House and Senate committees of conference will meet between now and end of the month to attempt to agree on differences in bills amended by the other chamber. Measures being negotiated include a bill proposing to regulate transportation networking companies (TNCs) such as Uber, and a bill that would regulate the public and private use of drones. Also under discussion are the 10-year highway improvement plan, mandatory minimum sentences, free skiing for seniors at Cannon Mountain during the week and the use of body cameras by police.
Wait for it….
Governor Hassan left her veto pen on the desk this week, but expect the ink to start flowing. The Governor has promised vetoes on two bills that would eliminate or greatly loosen the requirement to get a permit to carry a concealed weapon. She will also veto a bill that would require a 30-day waiting period before a new state resident could vote.

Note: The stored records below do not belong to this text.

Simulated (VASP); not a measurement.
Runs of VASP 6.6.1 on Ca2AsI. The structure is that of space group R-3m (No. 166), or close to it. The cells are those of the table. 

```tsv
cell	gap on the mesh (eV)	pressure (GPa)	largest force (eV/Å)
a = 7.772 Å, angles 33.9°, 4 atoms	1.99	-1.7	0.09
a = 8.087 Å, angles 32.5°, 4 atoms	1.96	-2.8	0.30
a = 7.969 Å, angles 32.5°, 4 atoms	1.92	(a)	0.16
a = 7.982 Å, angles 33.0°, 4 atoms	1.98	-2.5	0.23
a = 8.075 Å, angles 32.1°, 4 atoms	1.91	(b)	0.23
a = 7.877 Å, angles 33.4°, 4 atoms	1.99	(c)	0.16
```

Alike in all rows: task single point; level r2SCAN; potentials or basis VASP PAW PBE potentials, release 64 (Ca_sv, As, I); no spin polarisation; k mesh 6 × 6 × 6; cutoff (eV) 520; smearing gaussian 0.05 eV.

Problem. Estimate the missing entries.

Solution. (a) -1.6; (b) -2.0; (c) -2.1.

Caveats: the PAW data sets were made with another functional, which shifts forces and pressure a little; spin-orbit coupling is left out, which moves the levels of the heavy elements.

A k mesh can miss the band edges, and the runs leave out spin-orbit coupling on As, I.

Make Room. There’s one More
Despite an already crowded field, still another resident is now vying to become governor. Jillietta Jarvis of Sandown is gathering signatures for a petition that would allow her to run as an independent. Jarvis said she wants to offer voters a choice other than the candidates in the two main parties. If she is successful in getting 3,000 signatures, Jarvis will join a slate that already has four Republicans, four Democrats and one other independent. The GOP race features state Rep. Frank Edelbut, state Sen. Jeanie Forrester, Manchester Mayor Ted Gatsas, and Executive Councilor Chris Sununu. On the Democrat side, former Deputy Secretary of State Mark Connolly, activist Derek Dextraze, former Portsmouth Mayor Steve Marchand, and Executive Councilor Colin Van Ostern are running. Activist Mike Gill is running as an independent.
All Hail June 1
With the end of yesterday’s sessions, the House and Senate will each meet in session one more time, on June 1, to finalize work on committee of conference recommendations. Close to 70 bills are in committees of conference. On those where the committees can agree, the bills will require final votes. About 30 bills remain tabled in each chamber, with the vast majority of those destined to die there.